Completely false. Ask any Canadian how they feel about their internet or mobile phone bill and they will tell you they're being ripped off. We have been battling Rogers and Bell for decades, they have too much money and influence at this point.

1 comments

You know what I will have to contend the critical comments on this one are spot on. CBC marketplace is a good indicator.

You can still literally just go to the USA and get a sim chip that costs less to use in Canada than it does to do the opposite. Hmm.

I see a lot of your replies are to basically leave the country. Got a chip on your shoulder bud?
I mean my phone bill isn't 200$ and massively data capped with bad coverage anymore so if it's to get a better deal on your phone bill then that's my advice yes
I think financially literate people in Canada don't pay anywhere near $200. I've always paid around $50/mo for the last 20 years, without ever going out of my way to shop for promotions, and have been able to have all the data usage I could reasonably use (previously excluded watching videos when not on Wi-Fi, but the most recent plan of a few years has enough data that I no longer need to), plus extra bells and whistles like free roaming in the US. This is with both a corporate plan with Bell the last 6-7 years, and a regular single individual plan with Rogers all the years before that, so wasn't even with a lower cost provider.

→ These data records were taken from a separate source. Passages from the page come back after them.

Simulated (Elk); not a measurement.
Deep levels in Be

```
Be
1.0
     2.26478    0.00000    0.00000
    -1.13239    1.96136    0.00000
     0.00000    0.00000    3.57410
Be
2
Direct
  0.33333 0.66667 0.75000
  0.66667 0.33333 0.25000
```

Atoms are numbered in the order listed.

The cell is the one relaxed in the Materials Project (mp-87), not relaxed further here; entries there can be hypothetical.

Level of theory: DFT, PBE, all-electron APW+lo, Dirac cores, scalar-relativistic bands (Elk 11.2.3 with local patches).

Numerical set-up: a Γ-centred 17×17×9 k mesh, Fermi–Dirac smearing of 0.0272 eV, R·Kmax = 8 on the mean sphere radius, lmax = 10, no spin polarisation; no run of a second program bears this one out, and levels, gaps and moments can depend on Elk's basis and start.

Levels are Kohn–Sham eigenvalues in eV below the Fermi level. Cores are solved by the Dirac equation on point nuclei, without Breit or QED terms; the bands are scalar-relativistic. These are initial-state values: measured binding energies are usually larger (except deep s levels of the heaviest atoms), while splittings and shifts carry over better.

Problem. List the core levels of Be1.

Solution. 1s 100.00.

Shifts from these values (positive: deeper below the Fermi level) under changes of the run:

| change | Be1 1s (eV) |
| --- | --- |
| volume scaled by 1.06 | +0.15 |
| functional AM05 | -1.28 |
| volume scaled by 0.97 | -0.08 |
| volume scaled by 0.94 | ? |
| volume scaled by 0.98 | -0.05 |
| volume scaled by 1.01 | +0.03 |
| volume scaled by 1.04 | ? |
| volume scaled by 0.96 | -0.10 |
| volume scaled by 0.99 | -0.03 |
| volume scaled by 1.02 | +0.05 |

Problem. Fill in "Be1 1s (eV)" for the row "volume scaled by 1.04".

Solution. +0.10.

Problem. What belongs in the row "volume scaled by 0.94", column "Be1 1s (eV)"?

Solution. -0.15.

There are huge promotions multiple times a year because the competition is fierce between the top providers. When long-term contracts that subsidized phones were still around up to a few years ago, the buyouts to switch providers were so aggressive that you could end up with an extra few hundred dollars in your pocket on top of a new phone every 2 years when switching providers, or staying with the same provider and getting the loyalty/retention department to match offers. Yes, there may be better deals to be found down south sometimes, but not by enough of a margin to deal with cross-border banking, currency conversion, and much worse consumer protection laws for most people.

Yes, additional competition might potentially help drive prices down, but the low ROI on the huge amount of infrastructure required for such a small population might also result in worse economies of scale for all players resulting in the need to cut corners on coverage or service quality to remain competitive.

Also, I'm not convinced coverage is better down south. Anecdotally, I seem to hit way more deadspots driving down I5 through Washington and Oregon than I do on Highway 1 across BC to Alberta despite having much larger swathes of populated areas. I'm also shocked everytime I go to New York and get zero cell signal in every subway station including near Wall Street, when every underground transit station in Vancouver has coverage (admittedly Toronto does not have this though).

I have one question, have the prices gone up or down over the past decade? I will admit I'm not familiar with the market there for about as long for sure.

Last time I had a bill in my name in Canada it was pretty pricey to get any reasonable amount of international (Not just USA) roaming plans with reasonable amounts of data, like around 200 for sure.